Question

For each of the following sublevels, give the \(n\) and \(l\) values and the number of orbitals: (a) \(5 s ;\) (b) \(3 p ;\) (c) \(4 f\).

Short answer

(a) \(5s \): \( n = 5 \), \( l = 0 \), 1 orbital; (b) \(3p \): \( n = 3 \), \( l = 1 \), 3 orbitals; (c) \(4f \): \( n = 4 \), \( l = 3 \), 7 orbitals.

Step-by-step solution

Identify the Principal Quantum Number (n)

The principal quantum number, denoted as \( n \), represents the energy level of an orbital and is given directly in the notation. For each sublevel notation, identify the \( n \) value: (a) For \( 5s \), \( n = 5 \); (b) For \( 3p \), \( n = 3 \); (c) For \( 4f \), \( n = 4 \).

Determine the Azimuthal Quantum Number (l)

The azimuthal quantum number, \( l \), signifies the subshell and is assigned specific values based on the letter of the sublevel: s (\( l = 0 \)), p (\( l = 1 \)), d (\( l = 2 \)), f (\( l = 3 \)). Using this, we get: (a) For \( 5s \): \( l = 0 \); (b) For \( 3p \): \( l = 1 \); (c) For \( 4f \): \( l = 3 \).

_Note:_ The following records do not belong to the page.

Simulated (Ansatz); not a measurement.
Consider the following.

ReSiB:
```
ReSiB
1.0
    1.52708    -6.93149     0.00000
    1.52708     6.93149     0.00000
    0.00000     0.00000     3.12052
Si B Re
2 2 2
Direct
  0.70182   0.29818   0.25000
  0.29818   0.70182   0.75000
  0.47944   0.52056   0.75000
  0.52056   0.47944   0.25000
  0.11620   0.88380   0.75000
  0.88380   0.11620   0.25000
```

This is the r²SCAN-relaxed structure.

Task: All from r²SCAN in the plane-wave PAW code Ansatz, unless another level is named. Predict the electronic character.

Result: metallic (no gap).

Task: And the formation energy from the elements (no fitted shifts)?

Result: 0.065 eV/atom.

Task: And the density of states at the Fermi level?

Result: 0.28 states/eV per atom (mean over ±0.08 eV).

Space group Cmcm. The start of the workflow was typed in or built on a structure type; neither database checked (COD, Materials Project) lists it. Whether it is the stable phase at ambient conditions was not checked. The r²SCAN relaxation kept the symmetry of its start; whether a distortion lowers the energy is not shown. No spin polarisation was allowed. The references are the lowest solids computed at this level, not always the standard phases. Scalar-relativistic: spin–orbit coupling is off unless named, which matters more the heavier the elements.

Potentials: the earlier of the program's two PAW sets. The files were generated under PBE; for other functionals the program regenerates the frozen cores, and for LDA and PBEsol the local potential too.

Calculate the Number of Orbitals

The number of orbitals in a given sublevel can be determined by the formula \( 2l + 1 \). Using the \( l \) values from the previous step: (a) For \( 5s \): \( 2(0) + 1 = 1 \) orbital; (b) For \( 3p \): \( 2(1) + 1 = 3 \) orbitals; (c) For \( 4f \): \( 2(3) + 1 = 7 \) orbitals.

Key concepts

Principal Quantum Number

The principal quantum number, denoted as \( n \), plays a crucial role in the quantum mechanical model of the atom. It primarily indicates the main energy level or shell of an electron within an atom. Each principal quantum number corresponds to a different energy level. For example, an electron in the energy level \( n = 3 \) is at a higher energy state compared to an electron in \( n = 2 \).

The value of \( n \) can be any positive integer (1, 2, 3, etc.). This number not only tells us the energy level, but also gives an idea about the size of the orbital. Higher values of \( n \) correspond to orbitals that are farther from the nucleus and have higher energy.

• For \( 5s \), \( n = 5 \)
• For \( 3p \), \( n = 3 \)
• For \( 4f \), \( n = 4 \)

Azimuthal Quantum Number

Also known as the angular momentum quantum number and denoted as \( l \), the azimuthal quantum number determines the shape of the electron's orbital. Each value of \( n \) has a set of possible \( l \) values ranging from 0 to \( n-1 \). For example, if \( n = 3 \), then \( l \) can be 0, 1, or 2.
The specific letter designation (s, p, d, f) and corresponding \( l \) values are:

• s-orbital: \( l = 0 \)
• p-orbital: \( l = 1 \)
• d-orbital: \( l = 2 \)
• f-orbital: \( l = 3 \)

Using these designations, we can determine the azimuthal quantum numbers for each given sublevel:

• For \( 5s \), \( l = 0 \)
• For \( 3p \), \( l = 1 \)
• For \( 4f \), \( l = 3 \)

Orbitals

Orbitals are regions in an atom where there is a high probability of finding electrons. Each orbital is defined by the values of the quantum numbers \( n \) and \( l \).
The azimuthal quantum number \( l \) helps us determine the number of orbitals for a subshell using the formula \( 2l + 1 \). This formula captures all the possible orientations of the orbitals in space for that particular subshell. For example, in the p-subshell (where \( l = 1 \)), there are 3 orbitals because \( 2(1) + 1 = 3 \).

• For \( 5s \), \( l = 0 \), there is 1 orbital: \( 2(0) + 1 = 1 \)
• For \( 3p \), \( l = 1 \), there are 3 orbitals: \( 2(1) + 1 = 3 \)
• For \( 4f \), \( l = 3 \), there are 7 orbitals: \( 2(3) + 1 = 7 \)

By understanding the number of orbitals, we get an insight into how electrons are arranged in an atom and how they affect its chemical properties.